Some congressional aides said Virginia’s senior senator could be hoping for a last-minute intervention by GOP leaders who want him to run again, but others say he has made up his mind not to seek a sixth term.
One top GOP aide described the decision to retire as “solid.”
Warner has hardly been acting like a senator headed for retirement, though his fundraising efforts have been nearly dormant.
He recently traveled to Iraq and subsequently held a news conference in which he called for President Bush to start bringing troops home by Christmas.

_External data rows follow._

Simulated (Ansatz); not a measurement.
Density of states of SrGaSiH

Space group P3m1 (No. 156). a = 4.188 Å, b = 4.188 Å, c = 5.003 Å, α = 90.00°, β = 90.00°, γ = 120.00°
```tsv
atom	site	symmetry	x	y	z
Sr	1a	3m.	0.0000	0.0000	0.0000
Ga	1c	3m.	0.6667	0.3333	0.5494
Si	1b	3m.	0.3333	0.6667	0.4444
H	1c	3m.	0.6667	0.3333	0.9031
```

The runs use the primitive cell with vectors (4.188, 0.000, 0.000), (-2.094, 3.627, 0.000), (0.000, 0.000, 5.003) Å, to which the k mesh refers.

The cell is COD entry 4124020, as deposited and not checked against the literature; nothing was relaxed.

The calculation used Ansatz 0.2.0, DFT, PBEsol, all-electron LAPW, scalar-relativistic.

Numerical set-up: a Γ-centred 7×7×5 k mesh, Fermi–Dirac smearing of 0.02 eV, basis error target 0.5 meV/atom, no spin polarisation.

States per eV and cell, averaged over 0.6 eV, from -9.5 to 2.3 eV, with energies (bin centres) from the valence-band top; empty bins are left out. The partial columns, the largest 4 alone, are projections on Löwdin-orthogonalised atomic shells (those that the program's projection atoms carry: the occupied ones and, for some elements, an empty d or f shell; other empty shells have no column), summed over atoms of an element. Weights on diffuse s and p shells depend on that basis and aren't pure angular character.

Warner’s retirement would give Rep. Tom Davis, R-Va., an opening to move to the upper chamber, though he will likely be challenged for the GOP nomination. Davis is a political powerhouse in Northern Virginia, but many conservative Republicans in the southern and western parts of the state view him as unacceptably moderate.
Former Gov. Jim Gilmore has said he may run for the GOP nomination, and Lt. Gov. Bill Bolling and Attorney General Robert McDonnell are also possible candidates. Unlike Davis, all three have won statewide office and are considered staunch conservatives. Davis professes to be unfazed by competition from outside his home base.
“We have a lot of support around the state and in the party,” Davis told The Examiner last month. “We are going out and seeing what people are saying. We have donated a lot of money to candidates in Virginia and have a lot of friends.”
Davis has not said he would definitely run if Warner retires, and one knowledgeable Capitol Hill Republican said Davis would wait “a few days if not even a few weeks” to announce his plans.
Davis’ popularity in vote-rich Northern Virginia, a region that has pushed Democrats to victory in recent statewide elections, may not help him in a nomination fight. The state GOP’s executive committee will decide in the fall whether to select a nominee in a primary open to all Virginia voters, or by a convention, which would be limited to die-hard Republicans who tend to oppose moderates.
“A convention is probably more challenging for Tom Davis than a primary,” said Sean O’Brien, director of the University of Virginia’s Sorensen Institute for Political Leadership. “The more conservative candidates will probably have an easier time rallying the troops.”